It comes down on Monday, but if you are near Kingsport TN this weekend, there is still time to see a very good show at the Renaissance Center. The Appalachian Art Show for 2019 was juried by the Art Department curator at ETSU. She likes my work so I kind of expected to get in. But only one of my entries made it. The show this year is strong with a number of examples of really fine regional work. I was heartened that I got even one piece in once I took in all that did get selected.
What is striking in this year’s collection is the number of pieces that are ponderous and dark, with titles like “Premonition Destruction”, “A Blood Black Nothingness” and “Beauty Sleeps”. One landscape was a deep roiling sea with a lone raven searching for land. The best in show winner is Michelle O’Patrick-Ollis’ “Stage 4-Ressurecting Mama”. Her mother’s face is heavy with wistful thought, almost pressed right at yours on the picture plane. This is both honest and true, expressed with fugitive materials (coffee, conte and pastel) while recording the depth of hope that lives beyond this vanishing threshold.

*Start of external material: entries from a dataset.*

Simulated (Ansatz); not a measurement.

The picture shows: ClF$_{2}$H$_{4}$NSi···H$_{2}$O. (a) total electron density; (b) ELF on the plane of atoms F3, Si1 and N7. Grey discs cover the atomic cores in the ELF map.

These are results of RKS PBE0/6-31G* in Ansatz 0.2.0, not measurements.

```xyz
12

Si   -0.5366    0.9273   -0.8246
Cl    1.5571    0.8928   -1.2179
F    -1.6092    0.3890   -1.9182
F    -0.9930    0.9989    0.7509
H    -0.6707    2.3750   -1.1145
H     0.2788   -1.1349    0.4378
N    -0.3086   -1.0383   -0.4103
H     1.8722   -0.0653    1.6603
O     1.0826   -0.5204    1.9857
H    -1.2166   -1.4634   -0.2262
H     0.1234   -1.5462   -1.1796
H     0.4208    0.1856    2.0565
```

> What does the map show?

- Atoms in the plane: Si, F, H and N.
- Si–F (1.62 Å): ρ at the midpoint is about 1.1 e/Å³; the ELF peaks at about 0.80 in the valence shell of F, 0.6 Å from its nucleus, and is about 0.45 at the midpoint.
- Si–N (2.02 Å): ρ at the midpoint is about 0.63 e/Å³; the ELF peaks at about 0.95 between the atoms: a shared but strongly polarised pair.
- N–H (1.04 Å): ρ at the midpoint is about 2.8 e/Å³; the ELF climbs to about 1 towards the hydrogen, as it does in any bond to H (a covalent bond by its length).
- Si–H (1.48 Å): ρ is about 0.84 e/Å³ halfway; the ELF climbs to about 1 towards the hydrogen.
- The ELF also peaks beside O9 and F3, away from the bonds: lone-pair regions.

Not all the work spoke so confidently. In fact, there is despair in the room. I feel it also out on the airwaves, and in hearts that I pray for. No wonder the artists are showing us this. Our days are hard and there is a foreboding sense, like a gray fog, which is moving in. Only the brave speak of it. Artists are brave ones. And sometimes they are like weather vanes, sensing the change happening before others can articulate it. Many artists seem to know “that the world is an uninhabitable place, temporary at best, the delicate balance between eternities…” as poet laureate Dana Gioia writes in The End.
Search his work and others who are not afraid to speak what they are pondering carefully while still offering the viewer some thoughtful hope, showing “what still matters”.